Aspose.Words

How-to: Extract Images from a Document

All images are stored inside Shape nodes in a Document.

To extract all images or images having specific type from the document, follow these steps:

·          Use the Document.GetChildNodes method to select all Shape nodes.

·          Iterate through resulting node collections.

·          Check the Shape.HasImage boolean property.

·          Extract image data using the Shape.ImageData property.

·          Save image data to a file.

Example ExtractImagesToFiles

Shows how to extract images from a document and save them as files.

[Java]

 

public void extractImagesToFiles() throws Exception

{

    Document doc = new Document(getMyDir() + "Image.SampleImages.doc");

 

    NodeCollection shapes = doc.getChildNodes(NodeType.SHAPE, true);

    int imageIndex = 0;

    for (Shape shape : (Iterable<Shape>) shapes)

    {

        if (shape.hasImage())

        {

            String imageFileName = java.text.MessageFormat.format(

                    "Image.ExportImages.{0} Out{1}", imageIndex, FileFormatUtil.imageTypeToExtension(shape.getImageData().getImageType()));

            shape.getImageData().save(getMyDir() + imageFileName);

            imageIndex++;

        }

    }

 

    // Newer Microsoft Word documents (such as DOCX) may contain a different type of image container called DrawingML.

    // Repeat the process to extract these if they are present in the loaded document.

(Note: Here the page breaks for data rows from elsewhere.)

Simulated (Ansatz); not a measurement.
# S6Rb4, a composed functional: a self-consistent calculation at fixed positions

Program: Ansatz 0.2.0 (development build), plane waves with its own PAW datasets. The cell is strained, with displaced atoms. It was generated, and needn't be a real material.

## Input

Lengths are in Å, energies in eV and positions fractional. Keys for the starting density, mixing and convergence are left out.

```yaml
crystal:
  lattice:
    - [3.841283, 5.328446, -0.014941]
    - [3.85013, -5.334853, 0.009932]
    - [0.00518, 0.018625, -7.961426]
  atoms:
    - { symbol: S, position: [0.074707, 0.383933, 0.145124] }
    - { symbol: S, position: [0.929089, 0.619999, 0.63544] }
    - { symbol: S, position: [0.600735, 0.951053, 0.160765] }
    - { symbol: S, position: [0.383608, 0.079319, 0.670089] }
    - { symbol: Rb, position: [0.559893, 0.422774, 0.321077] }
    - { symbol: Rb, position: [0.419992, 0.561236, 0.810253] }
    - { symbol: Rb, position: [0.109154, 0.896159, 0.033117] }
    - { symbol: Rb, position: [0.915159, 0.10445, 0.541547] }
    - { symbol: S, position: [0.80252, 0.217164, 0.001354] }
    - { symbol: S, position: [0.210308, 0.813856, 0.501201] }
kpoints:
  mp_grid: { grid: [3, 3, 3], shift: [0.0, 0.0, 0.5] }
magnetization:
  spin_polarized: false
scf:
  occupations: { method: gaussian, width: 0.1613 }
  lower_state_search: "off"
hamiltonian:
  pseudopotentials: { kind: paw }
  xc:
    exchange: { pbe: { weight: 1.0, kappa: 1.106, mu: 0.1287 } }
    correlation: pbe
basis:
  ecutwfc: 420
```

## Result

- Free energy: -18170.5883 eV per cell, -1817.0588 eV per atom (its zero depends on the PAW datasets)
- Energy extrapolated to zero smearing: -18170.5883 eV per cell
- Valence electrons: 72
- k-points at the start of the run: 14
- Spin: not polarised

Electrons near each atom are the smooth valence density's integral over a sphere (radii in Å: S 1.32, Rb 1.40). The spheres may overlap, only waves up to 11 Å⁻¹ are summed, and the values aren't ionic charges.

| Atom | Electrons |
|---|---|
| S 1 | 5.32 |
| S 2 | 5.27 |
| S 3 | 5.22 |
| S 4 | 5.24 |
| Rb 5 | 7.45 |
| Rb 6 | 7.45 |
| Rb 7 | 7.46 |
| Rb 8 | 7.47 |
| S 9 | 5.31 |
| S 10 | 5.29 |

    NodeCollection dmlShapes = doc.getChildNodes(NodeType.DRAWING_ML, true);

    for (DrawingML dml : (Iterable<DrawingML>) dmlShapes)

    {

        if (dml.hasImage())

        {

            String imageFileName = java.text.MessageFormat.format(

                    "Image.ExportImages.{0} Out{1}", imageIndex, FileFormatUtil.imageTypeToExtension(dml.getImageData().getImageType()));

            dml.getImageData().save(getMyDir() + imageFileName);

            imageIndex++;

        }

    }

}